2n² + 3n is the sum of n terms of an arithmetic sequence. Find common difference
Answers
Answer:
If S(n) = 2n² + 3n then, find the common difference (d) of the AP.
Answer:
d = 4
Note:
• A sequence in which, the difference between the consecutive terms are same is called AP (Arithmetic Progression).
• Any AP is given as ; a , (a + d) , (a + 2d) , .....
• The nth term of an AP is given by ;
T(n) = a + (n - 1)d , where a is the first term and d is the common difference of the AP .
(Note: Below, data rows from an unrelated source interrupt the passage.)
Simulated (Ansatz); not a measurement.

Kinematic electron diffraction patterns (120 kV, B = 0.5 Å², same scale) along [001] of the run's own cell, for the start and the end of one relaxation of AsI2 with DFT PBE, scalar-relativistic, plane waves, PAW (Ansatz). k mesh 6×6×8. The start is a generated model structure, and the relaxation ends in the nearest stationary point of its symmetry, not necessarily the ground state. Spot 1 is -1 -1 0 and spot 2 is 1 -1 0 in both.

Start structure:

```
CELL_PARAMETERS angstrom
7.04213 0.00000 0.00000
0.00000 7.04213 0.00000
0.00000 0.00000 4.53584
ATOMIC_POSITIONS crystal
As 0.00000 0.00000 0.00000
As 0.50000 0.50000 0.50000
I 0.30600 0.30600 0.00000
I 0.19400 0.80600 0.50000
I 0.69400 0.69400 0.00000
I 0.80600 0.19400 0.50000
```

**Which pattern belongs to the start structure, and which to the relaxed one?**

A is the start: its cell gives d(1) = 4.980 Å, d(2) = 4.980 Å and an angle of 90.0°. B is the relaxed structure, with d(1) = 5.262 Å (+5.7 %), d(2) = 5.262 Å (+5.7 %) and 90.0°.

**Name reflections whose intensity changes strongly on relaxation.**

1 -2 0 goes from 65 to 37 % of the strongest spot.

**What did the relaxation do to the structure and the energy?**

• The common difference of an AP is given by ;
d = T(n) - T(n-1) .
• The sum of first n terms of an AP is given by ;
S(n) = (n/2)[2a + (n-1)d] .
• The nth term of an AP is given by ;
T(n) = S(n) - S(n-1) .
Solution:
It is given that ;
S(n) = 2n² + 3n
Thus;
S(n-1) = 2(n-1)² + 3(n-1)
Also;
=> T(n) = S(n) - S(n-1)
=> T(n) = [2n² + 3n] - [2(n-1)² + 3(n-1)]
=> T(n) = 2n² + 3n - 2(n-1)² - 3(n-1)
=> T(n) = 2[n² - (n-1)²] + 3[n - (n-1)]
=> T(n) = 2[n+(n-1)]•[n-(n-1)] + 3[n - (n-1)]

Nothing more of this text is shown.